Monday, December 16, 2013

The Member of the Wedding by Carson McCullers

And as she sickened with this feeling a thought and explanation suddenly came to her, so that she knew and almost said aloud: They are the we of me.  Yesterday, and all the twelve years of her life, she had been only Frankie.  She was an I person who had to walk around and do things by herself.  All other people had a we to claim, all other except her.  When Berenice said we, she meant Honey and Big Mama, her lodge, her church.  The we of her father was the store.  All members of clubs have a we to belong to and talk about.  The soldiers in the army can say we, and even the criminals on chain-gangs.  But the old Frankie had no we to claim, unless it would be the terrible summer we of her and John Henry and Berenice--and that was the last we in the world she wanted.  Now all this was suddenly over and changed.  There was her brother and the bride, and it was though when first she saw them something she had known inside of her: They are the we of me.

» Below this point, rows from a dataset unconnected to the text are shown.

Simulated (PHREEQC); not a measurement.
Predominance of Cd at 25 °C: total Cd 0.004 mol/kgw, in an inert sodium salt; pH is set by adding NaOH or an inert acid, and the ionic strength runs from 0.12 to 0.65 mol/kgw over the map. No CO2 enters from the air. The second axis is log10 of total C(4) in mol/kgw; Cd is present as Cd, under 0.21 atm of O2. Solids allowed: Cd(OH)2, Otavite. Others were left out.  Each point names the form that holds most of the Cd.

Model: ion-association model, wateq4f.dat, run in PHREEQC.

Carson McCullers' The Member of the Wedding opens by saying, "It happened that green and crazy summer when Frankie was twelve years old.  This was the summer when for a long time she had not been a member.  She belonged to no club and was a member of nothing in the world."  Mick Kelly, one of the protagonists of The Heart is a Lonely Hunter, claims that "[s]he wasn't a member of any bunch."  Both Frankie and Mick spend their summers wandering around, isolated from other teenagers, hanging out with those much younger than them if they hang out with anyone at all.  They share the same anxieties about maturing, especially the fact that they have endured sudden growth spurts and are now taller than their peers.  Both seem to have a closer relationship with their family's black servants than with their parents.

If I thought about it, there would probably be dozens of other similarities--so many that you might uncharitably say that The Member of the Wedding is a rehash by an author who only has one idea.  But I prefer to think of this short novel as a variation on a theme, a single riff plucked out of the fugue that is The Heart is a Lonely Hunter and sent off on a jazz solo.  (In fact, at one point McCullers writes that in Frankie "a jazz sadness quivered her nerves.")

Frankie responds to her isolation and anxiety by developing an obsession with her older brother and his upcoming wedding.  As her caretaker Berenice says, she is "in love with" their wedding, and she makes plans to escape the boredom of her life by running away with the newlyweds after the wedding:

Frankie stood looking into the sky.  For when the old question came to her--the who she was and what she would be in the world, and why she was standing there that minute--when the old question came to her, she did not feel hurt and unanswered.  At last she knew just who she was and understood where she was going.  She loved her brother and the bride and she was a member of the wedding.  The three of them would go into the world and they would always be together.

Just as in Lonely Hunter, McCullers' ability to write from a child's perspective is really uncanny.  Frankie and Mick can be precocious at times, but they never seem like adults disguised in children's clothes.  In Member, McCullers gives Frankie a companion in six-year old John Henry, and their conversations are perfectly attuned, I think, to the way kids talk.  The triangular relationship between Frankie, John Henry, and their caretaker Berenice--one which Frankie is constantly trying to extricate herself from, and then returning to--is the heart of the novel.  I was really struck by these comments by Berenice on her ex-husbands, which serve as a warning to Frankie:

"Why, don't you see what I was doing?" asked Berenice.  "I loved Ludie and he was the first man I ever loved.  Therefore, I had to go and copy myself forever afterward.  What I did was to marry off little pieces of Ludie whenever I come across them.  It was just my misfortune they all turned out to be the wrong pieces... You and that wedding at Winter Hill," Berenice said finally.  "That is what I am warning about.  I can see right through them two gray eyes of yours like they was glass.  And what I see is the saddest piece of foolishness I ever knew."
Later on there's a really fantastic scene where Frankie, yearning to be older, hangs around a taproom until a drunken soldier asks her on a date.  She, however, does not know what drunkenness looks like, and interprets it as eccentricity.  This all leads to a very frightening scene in his hotel room which very nearly becomes a sexual assault; again, perhaps like the scene between Mick Kelly and Harry Minowitz at the lake in Lonely Hunter.  But here the danger and the fear are amplified, and make a stark contrast to the adult world of intimacy and companionship that Frankie thinks she will be able to enter at the wedding.

We know, of course, that Berenice is right; Frankie will never be part of her brother's marriage in the way that she wants to be.  Yet when the moment comes, when we think we are prepared for the final sadness, McCullers finds a way to make the ending even more heartbreaking.  Despite being a third as long, The Member of the Wedding is nearly as moving and sad as The Heart is a Lonely Hunter, and seems to me like an author honing her most deeply held ideas, rather than an uninspired retread.